03 September 2008

Democracy in St. Paul: Pre-emptive Police

For the last year, we learn, an organization called the RNC Welcoming Committee has been under surveillance culminating in a raid before the Republican convention opened. The committee is an anti-war, anarchistic group dedicated to disrupting the convention. Their plans allegedly extended to using caltrips to disable buses carrying delegates and using themselves in human chains to blockade traffic throughout St. Paul. These were probably the sort of grandiose plans that young people of radical mindsets discuss anywhere they congregate, but they made the RNC Welcoming Committee a criminal organization that needed to be disabled pre-emptively. The raid uncovered some knives, a machete, and stockpiles of urine, along with more ordinary equipment.

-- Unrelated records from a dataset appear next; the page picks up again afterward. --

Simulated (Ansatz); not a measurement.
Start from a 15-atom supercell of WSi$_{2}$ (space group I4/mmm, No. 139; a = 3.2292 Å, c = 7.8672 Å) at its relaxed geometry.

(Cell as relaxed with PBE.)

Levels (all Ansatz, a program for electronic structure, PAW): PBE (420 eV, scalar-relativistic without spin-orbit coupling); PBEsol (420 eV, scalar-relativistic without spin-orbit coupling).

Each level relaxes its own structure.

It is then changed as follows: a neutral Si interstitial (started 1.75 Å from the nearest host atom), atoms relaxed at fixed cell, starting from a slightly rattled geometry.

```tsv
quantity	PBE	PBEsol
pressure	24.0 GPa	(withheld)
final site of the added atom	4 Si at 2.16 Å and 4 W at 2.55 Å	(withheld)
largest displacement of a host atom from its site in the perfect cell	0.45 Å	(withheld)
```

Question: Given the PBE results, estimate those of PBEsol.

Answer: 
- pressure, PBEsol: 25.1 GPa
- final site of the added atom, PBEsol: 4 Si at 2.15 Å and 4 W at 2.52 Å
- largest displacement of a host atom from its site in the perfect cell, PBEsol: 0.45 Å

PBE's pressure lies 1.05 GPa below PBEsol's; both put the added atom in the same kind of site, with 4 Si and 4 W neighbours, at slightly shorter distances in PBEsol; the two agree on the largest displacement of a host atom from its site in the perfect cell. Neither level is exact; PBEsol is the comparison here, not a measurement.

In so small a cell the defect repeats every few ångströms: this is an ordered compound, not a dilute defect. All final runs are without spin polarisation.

Dissidence doesn't entitle anyone to destroy property or endanger people. At the same time, I agree with dissidents' right to confront the objects of their protest, so long as their right to assemble doesn't contradict the delegates' equal right. A line has to be drawn defining the degree of civil disobedience that deserves police intervention. Part of civil disobedience, at least as defined by Dr. King, is a willingness to be arrested. To an extent, a dissident's willingness to be arrested could entitle him to go further. His willingness to be arrested is meant to illustrate how intolerable conditions supposedly have become. But the point of civil disobedience is to be civil, and I don't know if blowing the tires out of moving vehicles, if that's what the Welcoming Committee planned, counts as civil anything. It'd be one thing to try to fight one's way out of those ridiculous "free speech zones" and risk arrest in the process. It'd be another to wreck buses along the way. But lest I appear to be criticizing dissidents exclusively, civil disobedience can't have any constructive effect on society if it isn't allowed to happen. The ultimate question this time is whether the authorities were right to presume that the disobedience planned would be dangerously uncivil, or whether they erred on the side of security to the detriment of liberty.

1 comment:

Anonymous said...

"They who can give up essential liberty to obtain a little temporary safety, deserve neither liberty nor safety."